VERTICAL FLOW

Data Flows

Evidence moving up through the system – MRV, traceability, and disclosure.

IN THIS SECTION

MRV Systems(coming)
Traceability(coming)
Digital Infrastructure(coming)

In 30 Seconds

Data flows are the evidence infrastructure of sustainability. They don't sit at one layer – they move vertically through all five, connecting ground-level measurement to boardroom disclosure.

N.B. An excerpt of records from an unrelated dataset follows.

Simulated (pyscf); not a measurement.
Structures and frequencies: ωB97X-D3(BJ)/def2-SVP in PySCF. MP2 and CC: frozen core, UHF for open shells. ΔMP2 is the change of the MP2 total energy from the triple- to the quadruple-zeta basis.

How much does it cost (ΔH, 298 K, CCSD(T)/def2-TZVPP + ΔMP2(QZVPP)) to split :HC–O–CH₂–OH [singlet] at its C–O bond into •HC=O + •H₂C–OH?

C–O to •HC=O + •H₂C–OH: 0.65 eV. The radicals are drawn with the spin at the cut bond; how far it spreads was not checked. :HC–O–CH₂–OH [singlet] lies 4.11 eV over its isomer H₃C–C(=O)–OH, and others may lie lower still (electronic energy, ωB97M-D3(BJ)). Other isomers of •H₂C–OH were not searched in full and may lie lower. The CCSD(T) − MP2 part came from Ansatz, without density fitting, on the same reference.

From landscapes (L2): MRV data, satellite monitoring, ground-truth verification
Through value chains (L3): Traceability, chain of custody, impact measurement
To disclosure (L4-L5): Reporting data, audit trails, assurance evidence

The principle: Every claim at L4-L5 depends on data from L1-L3. No evidence, no credibility.

Where This Fits

Data flows are a vertical element in our 5-layer sustainability model – they move through all layers, not within them:

L5: Corporate Action
L4: Governance
L3: Ecosystem Services
L2: Landscapes
L1: Planetary
DATA FLOW
Strategy KPIs, board reports
CSRD, CDP, TNFD disclosure
Traceability, chain of custody
MRV, ground-truth, verification
Satellite, climate monitoring

Data flows upward – from measurement at ground level to disclosure at corporate level. The quality of data at each layer determines the credibility of claims above it.

Types of Data Flow

MRV (Measurement, Reporting, Verification)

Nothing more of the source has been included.